Blinken urges ASEAN to take ‘immediate action’ on Myanmar

In first meeting with ASEAN, US secretary of state calls for action on Myanmar and rejects China’s claims in South China Sea.

US Secretary of State Antony Blinken reaffirmed US's commitment to ASEAN centrality during Wednesday's video conference [Jim Watson/Pool via Reuters]
US Secretary of State Antony Blinken reaffirmed US's commitment to ASEAN centrality during Wednesday's video conference [Jim Watson/Pool via Reuters]

US Secretary of State Antony Blinken has expressed “deep concerns” about the military coup in Myanmar and called on Southeast Asian nations to take action to end violence and restore democracy in the country.

Blinken made the appeal during a meeting with foreign ministers of the Association of Southeast Asian Nations (ASEAN) on Wednesday.

ASEAN has been leading the main diplomatic effort on Myanmar since the country’s military seized power in a coup on February 1.

At least 902 people have been killed in the ensuing crackdown, according to a monitoring group, while tens of thousands of people have been displaced amid fighting between the security forces and newly formed armed groups across Myanmar.

During Wednesday’s video conference with ASEAN diplomats, Blinken urged the 10-country bloc, of which Myanmar is a member, to take “immediate action” on a five-point consensus that was agreed in April, according to a statement by the US Department of State.

The ASEAN plan calls for an end to the violence in Myanmar, the start of a dialogue between all parties, greater humanitarian access to conflict-affected areas as well as the appointment of a special envoy.

The plan – which coup leader Ming Aung Hlaing agreed to – has also received the backing of Russia, a key supplier of arms and training to Myanmar’s military.

The military, however, have since shown no intention of following through on the plan and have instead reiterated its own, entirely different plan to restore order and democracy in Myanmar. The lack of action has frustrated ASEAN’s most outspoken members such as Indonesia, Malaysia and Singapore, which are also additionally demanding the release of detained civilian leaders, including Aung San Suu Kyi.

Blinken backed that demand on Wednesday, urging ASEAN to take joint action to release all those “unjustly detained” in Myanmar and to appoint an envoy to begin the dialogue process between the country’s opposing sides.

It was not immediately clear if Myanmar’s military-appointed foreign minister responded to Blinken’s concerns.
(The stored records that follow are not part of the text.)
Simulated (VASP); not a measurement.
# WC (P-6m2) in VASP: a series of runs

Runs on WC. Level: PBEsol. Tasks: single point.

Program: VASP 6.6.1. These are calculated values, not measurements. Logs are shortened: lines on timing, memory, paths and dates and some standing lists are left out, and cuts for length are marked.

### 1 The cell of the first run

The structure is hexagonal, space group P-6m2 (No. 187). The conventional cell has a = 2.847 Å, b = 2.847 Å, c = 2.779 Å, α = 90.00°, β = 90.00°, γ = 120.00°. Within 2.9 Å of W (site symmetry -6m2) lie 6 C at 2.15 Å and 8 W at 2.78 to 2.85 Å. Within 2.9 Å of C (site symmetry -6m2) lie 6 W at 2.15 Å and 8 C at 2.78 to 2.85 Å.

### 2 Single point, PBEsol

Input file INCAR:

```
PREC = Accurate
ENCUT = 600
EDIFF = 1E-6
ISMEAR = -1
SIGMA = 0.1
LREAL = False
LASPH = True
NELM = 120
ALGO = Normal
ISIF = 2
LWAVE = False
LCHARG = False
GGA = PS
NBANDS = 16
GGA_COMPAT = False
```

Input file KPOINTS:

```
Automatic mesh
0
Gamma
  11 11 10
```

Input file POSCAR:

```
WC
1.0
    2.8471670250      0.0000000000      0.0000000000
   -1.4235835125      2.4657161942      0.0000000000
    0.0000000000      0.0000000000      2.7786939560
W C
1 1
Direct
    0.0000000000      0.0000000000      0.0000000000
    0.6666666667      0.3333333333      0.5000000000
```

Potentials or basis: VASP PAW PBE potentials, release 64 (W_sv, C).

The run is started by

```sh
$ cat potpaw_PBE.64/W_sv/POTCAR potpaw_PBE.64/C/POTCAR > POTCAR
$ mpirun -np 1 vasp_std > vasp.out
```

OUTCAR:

A Southeast Asian diplomat told the Associated Press news agency that the two-hour meeting was “very civil” despite the discussions on highly contentious issues.

The diplomat, who was involved in the meeting, said ASEAN member states have given Myanmar officials the names of its possible envoys from Thailand and Indonesia but there has been no response. Two ASEAN representatives who traveled to Myanmar last month asked to meet Aung San Suu Kyi and other detainees but were rebuffed, the diplomat added.

Blinken’s meeting with ASEAN was his first since US President Joe Biden took office in January and came amid concerns among diplomats and others that Washington has not been paying sufficient attention to a region that is crucial to its regional strategy to counter an increasingly powerful China.

The State Department said Blinken reaffirmed the US’s commitment to ASEAN centrality on Wednesday and underscored ASEAN’s essential role in the Indo-Pacific regional architecture.

He also went on to emphasise Washington’s rejection of China’s “unlawful maritime claims” in the South China Sea and said Washington “stands with Southeast Asian claimants in the face of (Chinese) coercion”, the statement said.

China claims vast swathes of the disputed South China Sea via its unilaterally declared, U-shaped, “nine-dash line” which intersects with the exclusive economic zones of Vietnam, Malaysia, Brunei, Indonesia and the Philippines, all ASEAN members.

Trillions of dollars in annual trade flows through the disputed waterway.

Malaysian Foreign Minister Hishammuddin Hussein said he hoped Wednesday’s meeting signalled a “refreshed commitment” to US multilateral cooperation in the region.

“We understand that multilateralism was not a key focus for the previous administration, but the Biden administration’s embrace of multilateral cooperation is a welcome development,” Hishammuddin said, according to a copy of his delivered remarks.

“This path is the only way forward to ensure stability, peace, prosperity and security for our region.”